Komansky, CEO Who Led Merrill’s Global Growth, Dies at 82
(Bloomberg) -- David Komansky, a college dropout who joined Merrill Lynch & Co. as a stockbroker and expanded the firm around the globe as chairman and chief executive officer during the bull markets of the 1990s, has died.
Komansky died Monday at 82, according to Jenn Komansky, one of his daughters. “The only thing I can say is that he was a wonderful husband and father, a wonderful friend, and everybody loved him,” she said.
As CEO from December 1996 to December 2002, Komansky added to Merrill’s network of retail brokers in Japan, Canada and Australia, making the firm’s share of revenue from non-U.S. sources higher than at any of its Wall Street competitors. When the stock market tumbled beginning in 2000, he faced criticism for having ballooned the company’s workforce to 72,000. He watched as his designated successor, Stanley O’Neal, slashed 25,000 jobs.

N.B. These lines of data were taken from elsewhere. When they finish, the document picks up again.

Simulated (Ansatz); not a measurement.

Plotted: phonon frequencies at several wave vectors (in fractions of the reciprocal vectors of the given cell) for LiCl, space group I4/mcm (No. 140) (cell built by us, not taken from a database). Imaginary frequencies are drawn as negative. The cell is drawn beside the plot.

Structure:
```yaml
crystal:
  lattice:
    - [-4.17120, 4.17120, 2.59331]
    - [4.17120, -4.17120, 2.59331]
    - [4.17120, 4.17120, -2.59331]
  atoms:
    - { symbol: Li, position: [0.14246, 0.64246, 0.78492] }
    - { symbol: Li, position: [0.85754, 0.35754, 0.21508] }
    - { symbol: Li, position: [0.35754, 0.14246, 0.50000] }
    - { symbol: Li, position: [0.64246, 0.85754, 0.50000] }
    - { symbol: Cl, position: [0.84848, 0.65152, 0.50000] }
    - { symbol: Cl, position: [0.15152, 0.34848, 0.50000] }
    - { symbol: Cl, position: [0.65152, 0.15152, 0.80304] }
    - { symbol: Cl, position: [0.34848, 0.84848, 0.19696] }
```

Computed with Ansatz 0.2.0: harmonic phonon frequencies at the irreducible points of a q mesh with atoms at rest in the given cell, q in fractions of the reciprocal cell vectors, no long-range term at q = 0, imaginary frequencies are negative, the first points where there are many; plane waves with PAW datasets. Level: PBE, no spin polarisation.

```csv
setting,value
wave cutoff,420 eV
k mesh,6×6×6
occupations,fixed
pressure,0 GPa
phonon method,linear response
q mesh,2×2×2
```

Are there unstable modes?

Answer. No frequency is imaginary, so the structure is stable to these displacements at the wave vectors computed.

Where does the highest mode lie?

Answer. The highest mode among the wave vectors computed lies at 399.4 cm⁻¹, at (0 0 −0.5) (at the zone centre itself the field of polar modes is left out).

In 2002, Komansky agreed to step aside earlier than planned to let O’Neal become CEO. Under O’Neal, Merrill would build a huge bet on the subprime-mortgage market that ultimately led to crippling losses and the end of its run as a standalone firm.
The sale of Merrill to Bank of America Corp. in September 2008 “broke my heart,” Komansky said in a 2010 interview with Bloomberg Television. He said he regretted supporting the 1999 repeal of Glass-Steagall, the law that had previously kept depository banks separated from institutions involved in capital markets.
“Dave personified the classic self-made Merrill Lynch leader, rising through the ranks to become a prominent figure in the world of international finance,” Merrill Lynch Wealth Management President Andy Sieg, who was an assistant to Komansky from 1998 to 2000, said in a note to employees. “His distinctive intellect and remarkable charisma made him popular with clients, colleagues and associates of all backgrounds, from retail investors to heads of state.”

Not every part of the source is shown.